Meanwhile, The Avengers stands as the unofficial starter’s pistol to the stacked 2012 summer movie slate. It’s the culmination of five separate movies that has been in the works for the better part of seven years. It combines some of the world’s most well-loved superheroes; Iron Man, Thor, Captain America, The Incredible Hulk, and features a perplexingly weak villain: Loki, Thor’s little brother.

Whether it’s the narrative of a brutal NHL playoff series or the Star Wars Trilogy, a story needs a great villain. You have to want the protagonists to succeed because of how powerful, vile and cruel the bad guys are. Lucic and company play a physical game that has permitted very little easy ice for the Capitals through three games. They play in the gray area between “gritty” and “dirty.” They aren’t just bullies, they’re flat-out good. After all, they have the Cup to prove it.

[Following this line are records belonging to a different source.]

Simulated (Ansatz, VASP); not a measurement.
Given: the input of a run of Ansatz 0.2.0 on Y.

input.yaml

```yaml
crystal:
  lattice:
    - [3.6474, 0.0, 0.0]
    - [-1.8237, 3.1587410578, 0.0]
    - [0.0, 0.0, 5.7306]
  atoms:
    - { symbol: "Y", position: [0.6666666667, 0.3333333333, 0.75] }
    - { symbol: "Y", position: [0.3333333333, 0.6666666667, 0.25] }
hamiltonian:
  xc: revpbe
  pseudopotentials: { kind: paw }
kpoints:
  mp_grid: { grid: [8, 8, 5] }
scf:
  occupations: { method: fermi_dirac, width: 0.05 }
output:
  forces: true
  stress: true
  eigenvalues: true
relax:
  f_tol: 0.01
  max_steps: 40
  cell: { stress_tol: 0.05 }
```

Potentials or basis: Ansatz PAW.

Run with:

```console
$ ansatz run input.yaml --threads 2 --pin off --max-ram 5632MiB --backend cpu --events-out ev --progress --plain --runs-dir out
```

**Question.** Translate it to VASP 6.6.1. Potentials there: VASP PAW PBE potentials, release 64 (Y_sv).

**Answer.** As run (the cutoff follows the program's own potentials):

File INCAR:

This is a bit confusing because when you play word association with the Caps and “villains,” your mind immediately heads to Pennsylvania. If the media-fueled rivalry between the Capitals and the Penguins doesn’t qualify, then the long-standing historical blood wars with Philadelphia would certainly rate.

Right now, the Pens and Flyers would certainly move the meter at Verizon Center. But after the physical and chippy play that’s dominated the first three games, the Bruins have cast themselves and an amalgam of Dr. Doom and Magneto. They are cunning and cruel, relentless as they are talented. And in a way, the fact that they are less familiar than the Pens and Flyers makes them a better villain. With a long-standing rivalry, those helpful television announcers will often instruct you to “toss the records out the window.” It seems that how the teams look on paper has figured greatly into the perception of the series.

In the limited terms available to describe hockey through hockey cinema, the Bruins are a terrifying fusion of Team Iceland and the Syracuse Bulldogs.

Meanwhile, we’re left to fend with The Avengers (surely bound to be) grappling with their own problems coming together as a team to defeat their foe. But once we get to the foe, unless there’s some big reveal that hasn’t leaked yet, it’s setting up to be a complete letdown.

I’m gonna go ahead and paraphrase a little bit of Samuel L. Jackson’s dialogue as I’m expecting it:

Nick Fury: “Avengers, we’ve assembled you because you’re the best of the best. There’s a mad villain out there who will destroy everything if we don’t stop him.”

Iron Man: “Who is it?”

Nick Fury: “It’s…Thor’s snotty little brother. Loki? Remember him? Pale guy, sort of beady-eyed.”

Not exactly high stakes, is it? Loki’s a beatable foe. Loki inspires annoyance but not that magical concoction of vitriol, fear, and respect that you need in a super villain. Loki is Daniel Briere, Martin St. Louis or maybe Brian Gionta. Even if he’s capable of winning against our heroes, he’s going to do it via trickery (Loki is literally the Norse trickster god) rather than terror.

The Capitals are not out of this series. A win on Thursday is almost a must. But they have their work cut out for them in such a great and terrible foe in Boston. The Bruins will continue to play beyond the whistle and abuse Braden Holtby as much as they can. They’ll goad the Capitals into penalties. They’ll test the limits of the NHL’s traditionally loose playoff officiating. Marchand will pester, Lucic will antagonize and Chara will physically dominate.

Believe me, I wish they were squaring off with Thor’s pipsqueak brother.